So much information is stored in PDF, yet a little experimentation suggestes that PDF gets short shrift from Google. So let's dig a little deeper in this PDF vs. HTML Google shootout.
I've been wondering just how well Google indexes PDF content. So I experimented by performing some Google searches on the PDF pages hosted at http://www.pdfhacks.com/eno/. That site hosts a single, 216-page PDF (BE.pdf). It also hosts this same PDF as a sequence of single PDF pages linked together using HTML frames (here).
If you search the full PDF using its pdfportal page, you get about as good a search as possible. Searching BE.pdf for "beatles" using pdfportal yields 25 pages, or 40 specific occurrences. That's my baseline.
Now, let's see what Google turns up. I'll search the full PDF, BE.pdf, using these search terms:
site:pdfhacks.com filetype:pdf inurl:BE.pdf beatles
Google has no trouble locating BE.pdf. The problem is that it is only one hit: BE.pdf. (Actully, it gave me three hits, each the same BE.pdf but at different URLs). To clarify my search for "beatles" in this 216-page PDF, I click the "View as HTML" link provided by Google. This also highlights my search term. Turns out that Google's HTML cache of this PDF stops at page 62. So, it only catches the first 11 occurrences of "beatles."
I wonder: did Google index any of this full PDF after page 62? A search for "beatles provided the most" (page 50) yields my BE.pdf. A search for "manner of the beatles" (page 160) does not. "showing the beatles that" (page 87) also fails. "john lennon of the beatles" (page 44) works. "breakup of the beatles" (page 169) fails. So it seems that Google indexed less than 1/3 of BE.pdf. That's funny.
Now let's try searching for "beatles" within the directory of single PDF pages:
site:pdfhacks.com filetype:pdf inurl:skinned_php "beatles"

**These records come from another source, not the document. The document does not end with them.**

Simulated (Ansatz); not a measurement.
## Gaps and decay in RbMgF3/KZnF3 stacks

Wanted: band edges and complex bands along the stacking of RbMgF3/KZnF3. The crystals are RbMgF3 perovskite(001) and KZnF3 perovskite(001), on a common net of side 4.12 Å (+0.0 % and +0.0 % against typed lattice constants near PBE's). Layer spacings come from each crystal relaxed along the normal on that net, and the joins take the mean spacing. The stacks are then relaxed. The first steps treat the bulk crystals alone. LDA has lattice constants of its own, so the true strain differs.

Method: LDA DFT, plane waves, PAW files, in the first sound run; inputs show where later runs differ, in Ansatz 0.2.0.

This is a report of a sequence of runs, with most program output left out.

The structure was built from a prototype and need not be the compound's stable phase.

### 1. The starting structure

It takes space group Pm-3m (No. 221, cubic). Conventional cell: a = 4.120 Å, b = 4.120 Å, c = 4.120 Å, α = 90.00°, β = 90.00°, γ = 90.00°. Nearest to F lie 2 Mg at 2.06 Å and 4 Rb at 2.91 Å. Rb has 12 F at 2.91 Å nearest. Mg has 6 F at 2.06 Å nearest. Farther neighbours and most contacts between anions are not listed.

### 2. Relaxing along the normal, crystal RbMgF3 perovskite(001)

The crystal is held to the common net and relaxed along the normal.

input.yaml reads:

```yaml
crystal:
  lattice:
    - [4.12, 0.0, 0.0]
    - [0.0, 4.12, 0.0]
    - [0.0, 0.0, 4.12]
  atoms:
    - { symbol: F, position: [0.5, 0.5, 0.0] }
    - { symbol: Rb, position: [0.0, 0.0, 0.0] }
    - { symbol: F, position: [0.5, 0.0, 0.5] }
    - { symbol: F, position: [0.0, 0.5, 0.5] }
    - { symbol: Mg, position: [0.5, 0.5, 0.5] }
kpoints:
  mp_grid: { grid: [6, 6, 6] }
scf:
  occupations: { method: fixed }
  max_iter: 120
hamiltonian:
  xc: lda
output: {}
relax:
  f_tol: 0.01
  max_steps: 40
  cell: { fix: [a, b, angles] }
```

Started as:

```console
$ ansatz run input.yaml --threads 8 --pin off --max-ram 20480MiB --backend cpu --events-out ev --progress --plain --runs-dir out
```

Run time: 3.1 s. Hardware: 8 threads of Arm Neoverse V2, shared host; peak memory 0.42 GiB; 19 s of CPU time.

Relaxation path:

That search yields six PDF pages in Google (44, 101, 119, 125, 207, and 216). Two of those pages show "beatles" twice, so that makes eight hits total. Let's take the phrase "different shades of meaning" from page 119 and perform a broader search:
site:pdfhacks.com filetype:pdf "different shades of meaning"
Consistent with our earlier experiments, this catches our single page 119, but it does not catch the full PDF, BE.pdf.
So it didn't matter whether our PDF document was published in full or in pieces. In both cases, Google indexes only part of the document.
For my next set of experiments, I took BE.pdf and created two parallel editions: the burst PDF edition, where every document page is a single PDF file, and the burst HTML edition, where every document page is a single HTML file. I linked to every page of these two editions from http://accesspdf.com/pdf_html_test, which shuffles the two editions together. After leaving this material online for awhile, Google finally indexed it.
First, let's search the PDF pages for "beatles", as we did before. Running the Google query:
site:accesspdf.com filetype:pdf inurl:pdf_pages "beatles"
Yields 20 PDF pages, which hold a total of 32 occurrences of "beatles." This falls short of our baseline of 40 occurrences, established above. One of the pages overlooked by Google is page 44 ("John Lennon of the Beatles"). A direct search for page 44:
site:accesspdf.com filetype:pdf inurl:pdf_pages inurl:pg_044
indicates that Google did not index it.
Now let's run the same search on the HTML pages:
site:accesspdf.com filetype:html inurl:html_pages "beatles"
This turns up 25 pages with a total of 38 occurrences of "beatles." But our baseline is 25 pages with 40 occurrences! Our 40 baseline hits include "beatlesesque" (page 119) and "beatless" (page 192). Google does not lump these in with "beatles," as our baseline search did.
Given two, nearly identical documents, one in PDF and one in HTML, Google seems to have completely indexed the HTML document while indexing only about 80% of the PDF. How about that?